Metric must have come to Ottawa a number of times in the early 2000s because it seems to me that Jez saw them multiple times at very tiny clubs. After the first time, he tried to get me to come out for the next one, raving about Metric’s live energy, especially that of frontwoman Emily Haines. He would go on to describe in great detail her peculiar dance, which I’ve since witnessed personally a few times. However, I’ve often wished that I had had the funds to join him for at least one of those early gigs because I think that her almost awkward dance and nervous energy would have translated even better on those intimate stages.
“Old world underground, where are you?” was like a breath of fresh air when it was released, especially for me. The first couple of years of the 2000s were a bit of a rough go musically. I had felt in a bit of a rut after the high of Britpop and was having a hard time getting motivated about new music. Metric’s debut was probably the first album I had heard from the new breed of Canadian indie rock bands that would go on to catch the music world on fire for the next five years or so. I had previously focused most of my attentions on music from the UK, through much of the 90s anyway, so having some favourites from my home country was almost a new thing to me.
“Combat baby” was actually released as a single from the album a whole year after the album’s release and it started to catch a lot of radio play. Before that though, it was just one of many tracks on an album I knew intimately from so many repeats on my MPIO mp3 player. Like many of the tunes, it is a quick hit, short and high energy and though when I think of “Old world underground, where are you?” I remember it as mostly a synth pop album, “Combat baby” is one of the more heavy hitting tracks. It plays almost to the angular post-punk scales, or to the borderline new wavers, definitely some Blondie vibes throughout.

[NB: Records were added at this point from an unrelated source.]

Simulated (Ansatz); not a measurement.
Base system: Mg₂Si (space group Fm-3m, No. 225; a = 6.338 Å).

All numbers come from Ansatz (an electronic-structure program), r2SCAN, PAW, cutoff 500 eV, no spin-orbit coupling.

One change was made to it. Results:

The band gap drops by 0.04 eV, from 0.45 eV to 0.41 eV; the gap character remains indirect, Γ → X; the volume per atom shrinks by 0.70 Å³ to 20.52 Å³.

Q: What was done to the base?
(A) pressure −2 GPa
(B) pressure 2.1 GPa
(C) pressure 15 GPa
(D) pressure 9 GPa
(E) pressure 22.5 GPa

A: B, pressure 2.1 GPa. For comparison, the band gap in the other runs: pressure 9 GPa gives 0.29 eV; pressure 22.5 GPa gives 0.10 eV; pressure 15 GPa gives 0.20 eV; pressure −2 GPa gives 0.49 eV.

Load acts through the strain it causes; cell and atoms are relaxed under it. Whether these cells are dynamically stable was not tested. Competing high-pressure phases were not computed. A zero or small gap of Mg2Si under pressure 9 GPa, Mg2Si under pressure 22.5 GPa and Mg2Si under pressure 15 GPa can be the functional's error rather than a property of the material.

“Said you would never give up easy
Combat baby, come back”
It kicks in with a chugging drum machine beat before the bass line picks up the barbells and starts flexing. The guitars just drive like the wind and you can almost picture Emily Haines strutting her stuff and wagging her head back and forth to get her blond hair flailing. And all the while, she is snarling wistfully about a lost lover, an antagonist, a bustle of excitement that didn’t settle for the status quo, but that might’ve since perhaps gone soft and settled, and she is missing that edge. By the end, though, you get the feels that she is kissing off, that she will be “fighting off the lethargy” and “painting the town black” going forward. Yes indeed.
*Back when one of Metric’s later tracks, “Breathing underwater”, came in at number 15 on my Best tunes of 2012 list.